Because of this, we'll suggest, Wale doesn't always get the props he deserves for the content of his rhymes. They wash over you instead of smashing you in the noggin.

So on his new project, the breezy and excellent Folarin II, Wale decides to give himself some flowers. "Never won a Grammy / I'm misunderstood," he spits on "More Love." Sentiments like this aren't delivered with bitterness, though. There is a conversational tone throughout the LP, as if the rap veteran is working out his own thoughts and, at 37, his own place in the game. The hook for that same joint is upbeat: "I love me, baby / You should love you more."
 
A sequel to his 2012 mixtape Folarin, Wale's latest offering is fun, playful and familiar. Sure, he and co-executive producer Rick Ross recruit some A-list producers (Cool & Dre, J.U.S.T.I.C.E. League, Harry Fraud) and top-notch guests (J. Cole, Jamie Foxx, Boyz II Men's Shawn Stockton), but the album isn't overly ambitious. It's not desperately reaching for the pop charts, which has sometimes been a fault of Wale's in the past.
 
A wonderful throwback vibe is going on here, as our host freshens up turn-of-the-century hip-hop and R&B samples for the now. Mike Jones's "Still Tippin'" becomes "Down South," a blazing spitfest featuring Maxo Kream and Yella Beezy. Q-Tip's "Vivrant Thing" becomes the dancefloor trifle "Poke It Out," featuring J. Cole (sample lyric: "She got a little butt / So what?"). And Puff Daddy's "I Need a Girl" becomes lead single "Angles," which flexes Wale's clever romanticism: "I put infinity stones on all your fingers."

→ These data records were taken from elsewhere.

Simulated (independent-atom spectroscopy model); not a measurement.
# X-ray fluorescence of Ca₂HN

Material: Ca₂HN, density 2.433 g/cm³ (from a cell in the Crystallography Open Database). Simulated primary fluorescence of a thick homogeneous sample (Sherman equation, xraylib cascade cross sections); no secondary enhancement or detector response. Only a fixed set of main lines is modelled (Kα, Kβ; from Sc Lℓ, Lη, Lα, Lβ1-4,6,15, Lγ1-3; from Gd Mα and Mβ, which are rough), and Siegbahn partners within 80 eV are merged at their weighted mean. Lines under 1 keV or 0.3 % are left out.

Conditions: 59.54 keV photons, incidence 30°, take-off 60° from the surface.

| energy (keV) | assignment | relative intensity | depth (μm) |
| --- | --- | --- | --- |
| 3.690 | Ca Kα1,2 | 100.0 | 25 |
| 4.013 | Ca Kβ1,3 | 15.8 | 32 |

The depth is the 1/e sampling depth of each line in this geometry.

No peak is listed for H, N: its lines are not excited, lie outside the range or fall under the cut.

Wale allows his skills to glide and his chest to puff out on the superb "Tiffany Nikes" and "Light Years" (with Ross). The former is rapid-fire, the latter more calculated. As always, the beat dictates. Perhaps the most compelling conceptual joint is "Fluctuate," which addresses the phoniness in the industry. Here, Wale examines how money has affected his inner circle and calls loyalty the "worst drug" he's used: "You gonna question who you trust when that paper fluctuate."

Ironically, while Wale is clearly disillusioned by the politics of the record industry, with Folarin II, he's given that industry a project worth rallying around.